LETTER: Dignity village not a best practice approach to homelessness

Encampment seems prone to become a jurisdictional and litigious mess

Re: Abbotsford Official Community Plan Amendment and Temporary Residential Use Permit Applications (OCP14-008 & TUP14-006)

I am strongly opposed to the creation of a cabin or “Dignity village” for many reasons.

Six months ago, Abbotsford City Council voted against rezoning to build a much-needed supportive housing program for homeless men through Abbotsford Community Services and BC Housing, both legitimate and reputable organizations.  Supportive housing is an evidence-based best practice approach to homelessness.  “Dignity village” is not an evidence-based best practice.  Abbotsford City refused to do what neighboring communities successfully do with supportive housing, yet is considering being the pilot project for such an encampment.  As Pastor Ward Draper, an advocate for the project notes, “it could be the first sanctioned dignity camp in all of Canada” (Abbotsford Times, October 28, 2013).
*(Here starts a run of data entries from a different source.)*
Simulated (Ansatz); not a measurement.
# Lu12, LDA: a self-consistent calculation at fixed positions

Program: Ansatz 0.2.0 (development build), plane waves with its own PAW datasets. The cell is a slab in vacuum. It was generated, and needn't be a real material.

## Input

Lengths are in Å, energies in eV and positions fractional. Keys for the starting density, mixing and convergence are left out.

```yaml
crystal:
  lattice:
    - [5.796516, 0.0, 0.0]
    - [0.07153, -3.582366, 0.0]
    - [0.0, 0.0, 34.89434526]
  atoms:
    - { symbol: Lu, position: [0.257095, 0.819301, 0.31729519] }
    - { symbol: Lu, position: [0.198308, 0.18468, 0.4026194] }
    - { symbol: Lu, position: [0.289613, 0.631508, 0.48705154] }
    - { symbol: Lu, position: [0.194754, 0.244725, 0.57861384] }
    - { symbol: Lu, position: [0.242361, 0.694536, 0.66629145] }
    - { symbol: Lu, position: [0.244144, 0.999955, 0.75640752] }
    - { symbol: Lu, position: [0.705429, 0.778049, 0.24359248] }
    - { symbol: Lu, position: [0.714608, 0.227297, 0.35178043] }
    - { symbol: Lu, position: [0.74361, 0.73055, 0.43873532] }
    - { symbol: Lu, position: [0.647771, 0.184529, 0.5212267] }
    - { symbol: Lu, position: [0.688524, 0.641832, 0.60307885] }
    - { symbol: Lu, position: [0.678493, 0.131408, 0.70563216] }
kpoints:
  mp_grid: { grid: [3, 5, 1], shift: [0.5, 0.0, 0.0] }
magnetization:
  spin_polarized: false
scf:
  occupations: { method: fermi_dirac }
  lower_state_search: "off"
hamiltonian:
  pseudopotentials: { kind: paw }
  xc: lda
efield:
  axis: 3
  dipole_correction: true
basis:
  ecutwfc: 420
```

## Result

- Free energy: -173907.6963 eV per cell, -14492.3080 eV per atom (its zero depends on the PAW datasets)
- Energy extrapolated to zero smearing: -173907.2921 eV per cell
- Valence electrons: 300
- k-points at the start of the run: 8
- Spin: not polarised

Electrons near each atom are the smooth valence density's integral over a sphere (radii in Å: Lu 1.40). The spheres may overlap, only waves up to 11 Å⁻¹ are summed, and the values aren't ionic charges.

The ADBA strongly opposed the supportive housing project that was ultimately quashed by Council.  A vocal member of the newly-formed Abbotsford Dignitarian Society proposing to build and operate “Dignity village”, is outgoing ADBA chair Paul MacLeod.  The ADBA has donated $10,000 and someone is offering up their unused land, far away from the downtown area.  This project seems to be more about furthering the interests of the ADBA than the homeless population.  I suspect if the homeless population truly wanted to live off a remote section of the highway, they would have already made their way there.  It is impossible to not be left with the perception that this $10,000 is something akin to “shush” money in an exploitative situation from the powerful to the powerless.

In the business of public service, it is not only our actions we must be accountable for, but the perceptions of our actions.  There is too large a gap between Abbotsford Council rejecting a supportive housing project and now considering a “Dignity village”.  The glaring disparity creates a strong impression that the current objective of the powerful supporting the project is not to adequately care for this vulnerable group of citizens, but to displace them to a location “out of sight, out of mind”.

If such an encampment is really the solution, it makes logical sense it be created in town, allowing residents direct access to social, health, and employment services.  I have difficulty understanding how such a project could be okay if built out of town, but is not okay in a central location in town.  It is a real concern that the response time of emergency services would be extended.  I believe we will create further harm by displacing already marginalized citizens to a location that is not visible, easily accessible and thereby unsafe.

Abbotsford City has been vehemently opposed to all such encampments in the past, using eviction notices, court applications, police enforcement, and some questionable acts that garnered national negative media attention.  There is no precedent for how a “Dignity village” would be governed and operated under Canadian law.  It is worth considering that any sanctioned encampment could quickly snowball into another source of criticism and shame for our community.  I am curious how the City would manage not renewing such TRU permits and the ensuing inferred liability.  “Dignity village” seems prone to become a jurisdictional and litigious mess.

Abbotsford Council rejected a secured, fully-funded evidence based best practice supportive housing solution to homelessness when it denied the final go ahead to Abbotsford Community Services.  Proceeding on the “Dignity village” proposal, financially backed by the ADBA, leaves me with the perception that Abbotsford Council cares less about the wellbeing of our homeless population, and more about appeasing the business community.  I believe Abbotsford Council grossly erred in rejecting supportive housing and would also err sanctioning this encampment.  Two wrongs do not make a right.   Another wrong decision now will not undo the damage of an earlier wrong decision.

Abbotsford should instead attempt to rectify the harm that has been done.  Council could grant the rezoning and explore with Abbotsford Community Services and BC Housing how we can recover the millions of dollars of capital and operational funding that has been lost from our community.

I am a property owner in Abbotsford and have been increasingly ashamed of such.  My next home will not be in Abbotsford if the City acquiesces and proceeds with “Dignity village”, as these choices reflect poorly on every one of us.  I refuse to live in a town where this is the best we can do.